MATLOW: Taking steps to combat disruption

Residents of Ward 22 are excited about the new Eglinton Crosstown LRT that will connect Toronto from Etobicoke to Scarborough.

In midtown, the new rapid transit line will be underground, with stations at Chaplin, Avenue, Yonge, Mount Pleasant and Bayview.

While the Crosstown will be a tremendous asset to our community, like any major construction project there will be challenges during construction. Most of the tunnel work will not affect at-grade activities, but there will be cuts to the street and temporary lane closures at intersections while the stations are built.

We all understand a certain amount of disruption is inevitable, but there are steps that I believe must be taken to protect our neighbourhoods, mitigate traffic impacts and support local businesses.

The TTC and Metrolinx have already responded to my request to improve the TTC bus barns site on the southwest corner of Yonge and Eglinton. I agree with the transit agencies’ decision to use the property as a construction staging ground to limit lane closures, but there is no excuse for continuing to leave the site a derelict eyesore for so many years. Earlier this spring, my office was successful in having boarding erected with well-designed panels informing the community about the Crosstown.

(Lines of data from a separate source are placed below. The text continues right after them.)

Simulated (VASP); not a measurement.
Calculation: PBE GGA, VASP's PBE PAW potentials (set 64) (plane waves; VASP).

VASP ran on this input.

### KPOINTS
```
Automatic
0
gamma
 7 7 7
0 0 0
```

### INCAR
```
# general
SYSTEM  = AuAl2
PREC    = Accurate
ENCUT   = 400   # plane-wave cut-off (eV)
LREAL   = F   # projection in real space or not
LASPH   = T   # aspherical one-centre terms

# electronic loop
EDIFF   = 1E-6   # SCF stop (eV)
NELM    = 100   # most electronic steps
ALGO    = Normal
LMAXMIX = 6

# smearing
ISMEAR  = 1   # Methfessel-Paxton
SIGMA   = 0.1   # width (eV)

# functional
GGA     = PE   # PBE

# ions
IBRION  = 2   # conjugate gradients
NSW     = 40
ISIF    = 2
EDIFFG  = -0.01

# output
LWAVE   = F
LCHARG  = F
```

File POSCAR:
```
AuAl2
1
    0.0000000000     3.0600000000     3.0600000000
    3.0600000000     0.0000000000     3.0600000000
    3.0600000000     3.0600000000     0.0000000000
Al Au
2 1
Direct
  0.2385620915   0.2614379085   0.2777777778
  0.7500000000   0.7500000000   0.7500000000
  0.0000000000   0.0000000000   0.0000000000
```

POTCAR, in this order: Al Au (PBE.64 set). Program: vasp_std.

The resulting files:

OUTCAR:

Moreover, I was able to help ensure that midtown’s major north-west artery will remain open during construction. For years, Metrolinx has stated that the closure of Allen Road is necessary. Given the disruption already cause by a lane closure, many residents expressed concern about the upheaval a complete shutdown would cause. I’m happy to report that, after months of working with Transportation staff and Metrolinx to find less-intrusive construction practices, Allen Road will remain open.

I am also advocating that the city’s transportation staff limit the duration of lane closures on Eglinton and mitigate the resulting flow of traffic on residential streets.

The success of local businesses affect our quality of life, property values and the ability of small business owners to support their families. I believe it is vitally important to support our local shops and restaurants.

We’ve sadly seen past major transit projects cause shops to close. This is not only unfair to merchants, but will reduce the vibrancy of Eglinton and adjacent main streets.

Therefore, I am working with the Eglinton Way and Mount Pleasant Village Business Improvement Areas on a Shop Local campaign.

Increased signage and new parking arrangements will be in place during construction. These measures are a good start, but we can all do our part to ensure that our unique local businesses are still standing — and thriving — when the Crosstown is completed.

I have pledged to do all of my holiday shopping in areas affected by the construction.

Please join me in keeping our community’s main streets vibrant.

Together, we were successful, after years of inaction on transit improvement on Eglinton Avenue, in ensuring the Crosstown would be finally built.

However, now that the project has begun we must continue to challenge Metrolinx to do it well — on time, on budget and with as little impact on local residents and businesses as possible.